Radical Republicans wanted to enact a sweeping transformation of southern social and economic life, permanently ending the old planter class system, and favored granting freed slaves full-fledged citizenship including voting rights.
The Radicals included such notable figures as Representative Thaddeus Stevens of Pennsylvania and Senator Charles Sumner of Massachusetts. Most Radicals had been associated with the Abolitionist movement before the Civil War.
After the war, they came to believe whites in the South were seeking to somehow preserve the old slavery system under a new guise. They observed an unrepentant South featuring new state governments full of ex-Confederates passing repressive labor laws and punitive Black Codes targeting freed slaves.
Black Codes in Mississippi prohibited freedmen from testifying against whites, allowed unemployed blacks to be arrested for vagrancy and hired out as cheap labor, and mandated separate public schools. Blacks were also prohibited from serving on juries, bearing arms or holding large gatherings.
When the U.S. Congress convened on December 4, 1865, representatives sent from the South included the former vice president of the Confederacy, Alexander Stephens of Georgia, along with four ex-Confederate generals, eight colonels, six cabinet members and numerous lesser known Rebels. Northern congressmen, furious upon realizing this, omitted the southerners from the roll call and thus denied seats in Congress to all representatives from the eleven former Confederate states.
Radical Republican views gathered momentum in Congress and were in the majority by the end of 1865. In April of 1866, Congress enacted a Civil Rights Act in response to southern Black Codes. The Act granted new rights to native-born blacks, including the right to testify in court, to sue, and to buy property. President Johnson vetoed the Act claiming it was an invasion of states' rights and would cause "discord among the races." Congress overrode the veto by a single vote. This marked the beginning of an escalating power struggle between the President and Congress that would eventually lead to impeachment.
Bitter personal attacks also occurred with Johnson labeled as a "drunken imbecile" and "ludicrous boor," while the President called Radicals "factious, domineering, tyrannical" men. Unfortunately for Johnson, he had appeared drunk in public during his vice presidential inauguration. Weakened by a fever at the time, he had taken brandy to fortify himself but wound up incoherent and lambasted several high ranking dignitaries who were present.

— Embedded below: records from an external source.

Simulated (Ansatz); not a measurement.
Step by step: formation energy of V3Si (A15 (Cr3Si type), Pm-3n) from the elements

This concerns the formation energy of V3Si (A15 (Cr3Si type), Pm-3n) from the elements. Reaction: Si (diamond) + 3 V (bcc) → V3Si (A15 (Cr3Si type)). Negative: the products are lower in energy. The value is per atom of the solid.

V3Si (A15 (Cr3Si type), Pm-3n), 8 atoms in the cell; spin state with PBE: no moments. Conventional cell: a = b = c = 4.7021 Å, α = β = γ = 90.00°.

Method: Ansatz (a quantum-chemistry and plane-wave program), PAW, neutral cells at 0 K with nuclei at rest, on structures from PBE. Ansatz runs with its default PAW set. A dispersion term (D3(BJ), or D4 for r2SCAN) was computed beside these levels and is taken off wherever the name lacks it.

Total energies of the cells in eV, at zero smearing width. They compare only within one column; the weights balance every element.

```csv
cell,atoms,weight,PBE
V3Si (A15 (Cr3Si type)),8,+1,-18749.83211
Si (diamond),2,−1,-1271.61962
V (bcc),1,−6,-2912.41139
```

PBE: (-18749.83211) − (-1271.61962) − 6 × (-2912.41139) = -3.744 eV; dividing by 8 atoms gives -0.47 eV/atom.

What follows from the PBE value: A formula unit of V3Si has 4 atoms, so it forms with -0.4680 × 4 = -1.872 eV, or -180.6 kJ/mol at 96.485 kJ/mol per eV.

In June of 1866, Congress passed the Fourteenth Amendment to the U.S. Constitution guaranteeing civil liberties for both native-born and naturalized Americans and prohibiting any state from depriving citizens of life, liberty, or property, without due process. The Amendment granted the right to vote to all males twenty-one and older. Johnson opposed the Amendment on the grounds it did not apply to southerners who were without any representation in Congress. Tennessee was the only southern state to ratify the Amendment. The others, encouraged in part by Johnson, refused.
Amid increasing newspaper reports of violence against blacks in the South, moderate voters in the North began leaning toward the Radicals. Johnson made matters worse by attempting to join all moderates in a new political party, the National Union Party, to counter the Radicals. To drum up support, he went on a nationwide speaking tour, but his gruff, uncouth behavior toward his political opponents alienated those who heard him and left many with the impression that Johnson's true supporters were mainly ex-Rebels. As a result, the Radicals swept the elections of November 1866, resulting in a two-thirds anti-Johnson majority in both the House and Senate.
With this majority, three consecutive vetoes by Johnson were overridden by Congress in 1867, thus passing the Military Reconstruction Act, Command of the Army Act, and Tenure of Office Act against his wishes.
The Military Reconstruction Act divided the South into five military districts under federal control and imposed strict requirements on southern states in order for them to be re-admitted to the Union including ratification of the Fourteenth Amendment and new state constitutions in conformity with the U.S. Constitution.
The other two Acts limited Johnson's power to interfere with Congressional Reconstruction. The Command of the Army Act required Johnson to issue all military orders through the General of the Army (at that time General Ulysses S. Grant) instead of dealing directly with military governors in the South. The Tenure of Office Act required the consent of the Senate for the President to remove an officeholder whose appointment had been originally confirmed by the Senate.
Many in Congress wanted to keep Radical sympathizer, Secretary of War, Edwin M. Stanton, in Johnson's cabinet. The political feud between the President and Congress climaxed as Johnson sought to oust Stanton in violation of the Tenure of Office Act.
During a cabinet meeting in early August, Stanton had informed the President that the five military governors in the South were now answerable to Congress and not to the President and that the new military chain of command passed from the Commander of the Army through the House of Representatives.
On August 12, 1867, an outraged Johnson suspended Stanton and named General Ulysses S. Grant to replace him. However, the Senate refused to confirm Johnson's action. Grant then voluntarily relinquished the office back to Stanton.
On February 21, 1868, challenging the constitutionality of the Tenure of Office Act, Johnson continued his defiance of Congress and named General Lorenzo Thomas as the new Secretary of War and also ordered the military governors to report directly to him. This time Stanton refused to budge and even barricaded himself inside his office.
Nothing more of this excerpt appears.